Re: Proposed Charter and Agenda for IRI BOF at IETF 76 from Maciej Stachowiak on 2009-09-26 (public-iri@w3.org from September 2009)

From: Maciej Stachowiak <mjs@apple.com>
Date: Sat, 26 Sep 2009 16:37:47 -0700
To: Mark Nottingham <mnot@mnot.net>
Cc: "Roy T. Fielding" <fielding@gbiv.com>, Larry Masinter <masinter@adobe.com>, "PUBLIC-IRI@W3.ORG" <PUBLIC-IRI@w3.org>
Message-id: <0D37D7F2-8092-40C7-B2C3-A160116698B6@apple.com>
On Sep 26, 2009, at 3:04 PM, Mark Nottingham wrote:

> I agree with Roy, and would add that this document hides the new  
> information (i.e., how to get from random bits to a valid URI or  
> IRI) too deeply; for example, if HTTPbis wanted to reference this  
> thing, it would need to do so by specifying a section in the IRI  
> spec, even though HTTP doesn't use IRIs at all.
>
> What I'd like to see is:
>  a. A revision of the IRI spec (if necessary), and
>  b. A new spec defining how to get from random bits to a URI or an  
> IRI (allowing the application to choose which one it needs to end up  
> with).
>
> Then, different specs can refer to URIs if they want to, IRIs if  
> they want to, and optionally specify this processing as a step  
> beforehand, and do so clearly.

It seems like the only difference between your proposal and Larry's is  
whether strict processing of IRIs and lenient processing of strings  
that may or may not be valid IRIs are in the same spec or two separate  
specs.

I don't see a great advantage in splitting the specs, as this makes  
cross-references more complicated. If it were just a matter of  
transforming the kind of string that may appear in an "href" attribute  
into a valid IRI, then your proposal might be plausible. However, in  
addition to converting to a URI, HTML UAs also need to be able to do  
the following to resource identifiers treated with lenient processing:  
(a) separate into components, even when the string is not a valid URI  
or IRI, and in a way that is not necessarily equivalent to first  
converting to a valid IRI or URI; (b) resolve a reference relative to  
a base when either the reference or the base might not be a valid URI  
or IRI; (c) determine if a reference is "absolute" even if it might  
not be a valid URI or IRI. That would mean a great deal of algorithms  
defined in a totally separate place from the URI spec. This is what  
the Web Address spec[1] attempted to do, and it ends up duplicating a  
lot of concepts from IRI/URI. This effort was set aside in favor of  
IRIbis incorporating the necessary content.
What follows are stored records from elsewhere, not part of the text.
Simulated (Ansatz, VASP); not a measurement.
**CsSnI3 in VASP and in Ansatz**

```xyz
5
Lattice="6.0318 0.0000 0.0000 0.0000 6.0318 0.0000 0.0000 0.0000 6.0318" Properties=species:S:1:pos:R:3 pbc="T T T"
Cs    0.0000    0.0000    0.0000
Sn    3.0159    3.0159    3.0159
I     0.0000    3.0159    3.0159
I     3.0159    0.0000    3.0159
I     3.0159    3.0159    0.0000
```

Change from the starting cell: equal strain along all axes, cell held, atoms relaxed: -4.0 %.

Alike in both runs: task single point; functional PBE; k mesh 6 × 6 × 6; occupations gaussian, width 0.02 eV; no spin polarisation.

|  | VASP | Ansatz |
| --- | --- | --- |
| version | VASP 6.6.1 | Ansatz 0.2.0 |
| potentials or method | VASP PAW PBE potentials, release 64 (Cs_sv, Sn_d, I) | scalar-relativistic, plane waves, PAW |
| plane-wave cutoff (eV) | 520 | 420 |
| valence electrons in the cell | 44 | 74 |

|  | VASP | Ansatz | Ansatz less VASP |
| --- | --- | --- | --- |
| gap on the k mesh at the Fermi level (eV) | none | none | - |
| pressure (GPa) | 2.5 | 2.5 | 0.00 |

I do agree that the lenient processing rules are hidden too deeply in  
Larry's current draft, but I do not think this is intrinsic to the  
content being in a single document.

Note: it's not clear to me why HTTPbis would want to reference lenient  
processing rules for URIs/IRIs. Are HTTP servers and proxies not  
strict in what they accept?

Regards,
Maciej

[1] http://www.w3.org/html/wg/href/draft.html

>
>
> On 26/09/2009, at 5:19 AM, Roy T. Fielding wrote:
>
>> Larry, your changes to the IRI draft make it incomprehensible.
>>
>> I think this is getting ridiculous.  We don't need a working group.
>> We don't even need an updated draft, at least not for LEIRI, Href,
>> and whatever it is that we call HTML5 references.
>>
>> HTML5 wants to specify the *process* of taking arbitrary data entry
>> in various places and transforming it into a) something the browser
>> displays, and b) a URI for use on the wire.  What they are calling  
>> URL
>> is the arbitrary data entry part, NOT the resulting URI, which is why
>> it is so frigging annoying and inconsistent with all other standards.
>> LEIRI made the same mistake.
>>
>> The purpose of IRI is to specify the allowed syntax for what one
>> might see on the side of a bus as a Web address in i18n-friendly,
>> human-readable form.  That is why the IRI syntax does not allow
>> common delimiters like whitespace, quotes, and brackets (except
>> for IPv6 literals).  It does not define a data-entry box.
>>
>> URI is in the same boat, except that it also defines the allowed
>> syntax for on-the-wire usage in HTTP, etc.  It is intentionally
>> limited for use in embedded plain text.  It does not define a
>> data entry box.
>>
>> Both IRI and URI are intended to define standards for the Internet
>> in the same way as the US Postal Service residential addresses have
>> a standard normal form.  The fact that an envelope does not prevent
>> a person from writing an arbitrary form of address in the hope that
>> a mail carrier can interpret it for them is not an indication that
>> the standard is somehow "wrong" -- what matters is that following
>> the standard is known to be interoperable, and everything else is
>> just an experiment in forgiveness.
>>
>> What HTML5 wants to define is how to process a data entry box
>> in the same way across all browser implementations, and there is
>> nothing wrong with such a definition appearing in HTML5 *except*
>> for the fact that the editor has chosen an existing well-known
>> term that means something else to describe it, which conflicts
>> with all prior uses of that term.  Just stop that nonsense by
>> changing the HTML5 draft wording to talk about references, not URLs.
>> HTML5 does not require changes to IRI, and certainly not to URI.
>>
>> Changing IRI (or URI) so that it conforms both to the side of a
>> bus definition and a data entry definition is insane.  They are
>> not the same thing.  They do not share the same concerns.  A
>> reference might allow anything, depending on its context and the
>> technology used to parse it; it is the post-processing that
>> produces an IRI/URI.
>>
>> ....Roy
>>
>
>
> --
> Mark Nottingham     http://www.mnot.net/
>
>
Received on Saturday, 26 September 2009 23:38:28 UTC